The availability of credit for small businesses has been a concern throughout the economic recovery. Our latest quarterly survey of US bank risk managers indicates we may be turning a corner. Not only are the bankers we surveyed generally optimistic about the credit market, they are expecting the credit situation to improve significantly for small business borrowers.
Nearly 2/3 of respondents (62%) said the supply of credit for small business loans would satisfy demand in the upcoming six months, and 89% said the approval rate for small business loans would hold steady or increase. Our survey also found that 79% of respondents believe the delinquency rate on small business loans would remain flat or decrease during the next six months.

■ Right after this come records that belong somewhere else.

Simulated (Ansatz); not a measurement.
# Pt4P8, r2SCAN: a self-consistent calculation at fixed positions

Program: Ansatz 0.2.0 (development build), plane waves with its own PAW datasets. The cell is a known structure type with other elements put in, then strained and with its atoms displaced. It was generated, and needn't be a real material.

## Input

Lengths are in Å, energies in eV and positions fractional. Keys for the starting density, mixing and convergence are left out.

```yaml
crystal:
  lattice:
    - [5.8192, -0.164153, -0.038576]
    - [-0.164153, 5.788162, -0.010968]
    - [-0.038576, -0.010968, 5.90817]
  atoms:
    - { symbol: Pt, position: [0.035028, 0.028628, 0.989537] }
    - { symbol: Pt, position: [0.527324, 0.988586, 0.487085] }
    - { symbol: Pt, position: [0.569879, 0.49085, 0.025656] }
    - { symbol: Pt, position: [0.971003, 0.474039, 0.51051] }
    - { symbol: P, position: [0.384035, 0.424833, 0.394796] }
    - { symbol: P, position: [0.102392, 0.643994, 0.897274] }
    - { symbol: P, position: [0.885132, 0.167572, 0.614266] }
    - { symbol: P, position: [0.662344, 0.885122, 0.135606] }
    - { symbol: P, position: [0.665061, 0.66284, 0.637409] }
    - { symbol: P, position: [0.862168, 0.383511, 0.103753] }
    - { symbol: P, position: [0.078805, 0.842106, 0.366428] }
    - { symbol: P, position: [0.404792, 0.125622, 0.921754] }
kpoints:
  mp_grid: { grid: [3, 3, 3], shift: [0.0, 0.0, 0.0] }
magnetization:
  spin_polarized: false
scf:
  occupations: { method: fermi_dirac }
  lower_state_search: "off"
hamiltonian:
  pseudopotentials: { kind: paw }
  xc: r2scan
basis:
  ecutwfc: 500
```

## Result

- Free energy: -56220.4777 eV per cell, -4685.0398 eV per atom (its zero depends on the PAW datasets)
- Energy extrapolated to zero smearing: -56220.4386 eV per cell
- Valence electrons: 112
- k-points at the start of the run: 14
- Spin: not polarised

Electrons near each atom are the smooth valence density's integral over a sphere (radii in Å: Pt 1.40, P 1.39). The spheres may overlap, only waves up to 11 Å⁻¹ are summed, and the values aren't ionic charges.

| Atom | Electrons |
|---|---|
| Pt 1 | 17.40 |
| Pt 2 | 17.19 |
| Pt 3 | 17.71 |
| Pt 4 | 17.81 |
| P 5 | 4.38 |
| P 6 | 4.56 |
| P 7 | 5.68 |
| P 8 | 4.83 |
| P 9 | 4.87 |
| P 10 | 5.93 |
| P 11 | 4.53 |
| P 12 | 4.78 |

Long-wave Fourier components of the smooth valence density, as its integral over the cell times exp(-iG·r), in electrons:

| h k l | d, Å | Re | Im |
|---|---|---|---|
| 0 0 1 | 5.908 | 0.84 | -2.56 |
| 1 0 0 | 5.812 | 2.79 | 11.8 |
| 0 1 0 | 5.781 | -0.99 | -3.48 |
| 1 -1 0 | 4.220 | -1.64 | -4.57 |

This is arguably the most optimistic forecast for small business lending we’ve ever seen in our survey’s three-year history.
Moreover, 70% of respondents believe the amount of credit requested by small businesses will increase over the next six months. If this proves true, it would be a marked change in a recent trend—FDIC data has shown lackluster demand for credit by small businesses over the past three years.
In addition, a majority of respondents (52%) expect the aggregate amount of credit extended to small businesses to increase during the next six months, while just 10% expect there to be a decrease in the credit extended to small businesses. Those figures were 42% and 15%, respectively, in last quarter’s survey.
The upbeat sentiment reflected in our latest results makes me think it’s possible that we’ll see small businesses picking up the pace of investing and hiring in the months ahead.
This outlook is much more positive than the results of our survey of European credit risk managers, released earlier this month. Only 41% of European bankers surveyed believed that small businesses would request more credit, and just 29% expected an increase in the amount of credit granted to small businesses due to lingering economic issues across Europe.